Carving Out Your Niche as a Young Professional

Note: This is a slightly modified version of an original post on my personal blog, better mistakes.

Peggy Olson, from Mad Men

Peggy Olson, young professional extraordinaire

Re-watching a few episodes of the AMC show Mad Men recently, I was struck by how many of its characters provide examples of young professionals trying to carve out their own little niche in the world.

One character ends up at the head of the fledgling Television Department.  In the early 1960s, television advertising was still considered the stepchild of the advertising world, and he is constantly struggling to find creative ways to adapt his media buying skills to a new medium.  Another character, Peggy Olson, takes advantage of a mentor relationship with the Creative Director and her own creative skills to move up the ladder.  Starting as a secretary, Olson eventually becomes a copywriter in a world where women typically did not hold much respect.  Finally, in one of my favorite lines of the show, a character explains how she made the transition from being a housewife to become the manager of her husband (a famous comedian):

“This is America.  Pick a job, then become the person who does it.”

With those characters’ trials in mind, I thought about my struggle to carve out my own niche as a young professional. I came up with three important aspects that should help you as you navigate the working world for the first time:

Own your expertise.  Some people are lucky enough to have one glaringly obvious skill that sets them apart from their colleagues — their expertise is easy to see.  But for many others, it’s a matter of combining a few more common skills in an uncommon way.  In my case, this meant combining my interest in technology and social media, my experience advising students, and my communication skills.  None of those skills on their own are particularly novel here in our office (I have some very talented colleagues), but recognizing how useful they are combined was an important discovery. It has allowed me to take the lead in conversations among colleagues when we discuss how technology and social media will impact the job/internship search, and to present those ideas to students in engaging ways both online and off. 

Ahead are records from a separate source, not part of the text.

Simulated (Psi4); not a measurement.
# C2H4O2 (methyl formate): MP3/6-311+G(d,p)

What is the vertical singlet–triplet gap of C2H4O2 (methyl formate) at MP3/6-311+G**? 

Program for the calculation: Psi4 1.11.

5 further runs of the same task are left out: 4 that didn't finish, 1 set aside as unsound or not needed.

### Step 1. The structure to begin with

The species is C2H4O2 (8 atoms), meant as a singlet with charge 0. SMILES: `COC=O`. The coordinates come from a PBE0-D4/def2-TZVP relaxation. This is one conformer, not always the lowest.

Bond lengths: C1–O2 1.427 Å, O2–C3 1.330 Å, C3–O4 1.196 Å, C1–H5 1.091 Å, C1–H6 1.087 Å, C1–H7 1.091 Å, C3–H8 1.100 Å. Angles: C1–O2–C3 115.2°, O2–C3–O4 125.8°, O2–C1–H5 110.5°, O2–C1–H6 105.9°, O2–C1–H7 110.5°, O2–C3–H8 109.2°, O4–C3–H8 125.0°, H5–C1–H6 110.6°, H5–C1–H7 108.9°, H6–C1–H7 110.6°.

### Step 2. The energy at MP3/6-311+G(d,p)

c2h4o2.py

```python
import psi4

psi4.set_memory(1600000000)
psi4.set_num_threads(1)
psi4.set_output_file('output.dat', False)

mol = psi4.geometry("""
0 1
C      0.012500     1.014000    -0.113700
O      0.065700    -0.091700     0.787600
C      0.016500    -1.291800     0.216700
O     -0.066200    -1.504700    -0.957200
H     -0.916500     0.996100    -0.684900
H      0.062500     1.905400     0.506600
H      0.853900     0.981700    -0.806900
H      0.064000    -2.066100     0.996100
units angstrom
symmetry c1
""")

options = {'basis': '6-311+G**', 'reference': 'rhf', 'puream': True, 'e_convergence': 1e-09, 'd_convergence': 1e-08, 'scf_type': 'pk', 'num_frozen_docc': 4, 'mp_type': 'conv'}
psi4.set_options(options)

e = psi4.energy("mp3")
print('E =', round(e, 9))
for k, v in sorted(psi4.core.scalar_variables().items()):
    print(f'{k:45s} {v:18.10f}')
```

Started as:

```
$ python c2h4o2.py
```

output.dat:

Reflect on your own abilities.  What comes natural to you, and what are some skills or abilities that you’re consistently complimented on?  How can you tie those skills into your professional aspirations?  If you need some more help with this, be sure to try the ‘me at my best’ exercise.

Find mentors.  Navigating the professional world can be a daunting task for a recent graduate, and mentors can make that process exponentially easier and more productive.  A mentor can act as a sounding board for new ideas, can steer you toward opportunities and projects that will utilize your skill set, and help you understand the politics of your organization.  I’ve been fortunate enough in my time here to have a few fantastic mentors that have helped me along the way.  One has a very strong grasp of my interests and skills, and consistently pushes me to go outside my boundaries.  This has allowed me to not only utilize my expertise, but to continue growing in my role and beyond.  Another mentor is always there when I have a slightly ‘off the wall’ idea, and helps me think through both the opportunities and challenges it presents for our organization.  Even if you’re performing well in your role, a good mentor can mean the difference between staying exactly where you are (both literally and figuratively), and continuing to grow as a professional.  Penelope Trunk offers up some great tips for finding and keeping a mentor.

Prove it.  In the end, results are what really matter.  When you’re just beginning your professional life, you can sometimes get so bogged down in trying to complete the day-to-day tasks for your job that it seems impossible to stand out from the crowd in any meaningful way.  While it’s normal to go through a learning and adjustment period at the start of a new job, remember why you were hired; it’s not because you were the “most adequate” of all the people they interviewed!  You may not have the autonomy or authority to make big innovations at your organization right away, but you should always be thinking about how you can contribute above and beyond your job description.  Offering extra help to colleagues, showing enthusiasm by taking on ‘orphaned’ projects, and looking for more efficient ways to do your job are all great places to start.

Take me for example. I felt that a blog would be a great way for us to communicate our message to students in a more timely manner.  But before making a big push for an office blog, I needed to prove that I could write clear, engaging posts about career topics…so I decided to create one for myself. I was able to provide my coworkers and supervisors a tangible example of what I planned to ask for, and what success in that area would look like.

Your path will obviously be different than mine — after all, it’s your niche!  But if you have the confidence to own your expertise, the humility and curiosity to understand that you have a lot left to learn, and the determination to follow through and make your mark, you’ll go pretty far.  What are some of your tips for carving out a niche as a young professional?

2 Responses to Carving Out Your Niche as a Young Professional

  1. Ken Sundheim says:

    To add to your comment, when carving out a niche, try your best to make sure that this niche is needed on the job market. Contributing “above and beyond your job description:” There is a famous story of when Roy Kroc, the founder of McDonalds, gave a speech to a group of MBA students. After, they went out to have lunch or drinks (not important) and he asked the students what he did. Obviously, they responded that he sold hamburgers. He told them that he was in the real-estate business. Point being is that if you brand yourself as one thing with only one skill, there are limits. Your education does not stop after receiving a piece of paper.

    Ken Sundheim
    KAS Executive Sales and Marketing Recruiters

  2. This really is an excellent article. I think one of the biggest things that jumped out at me is how important it is to be creative and think outside the box — something that all too many fail to practice in today’s day and age.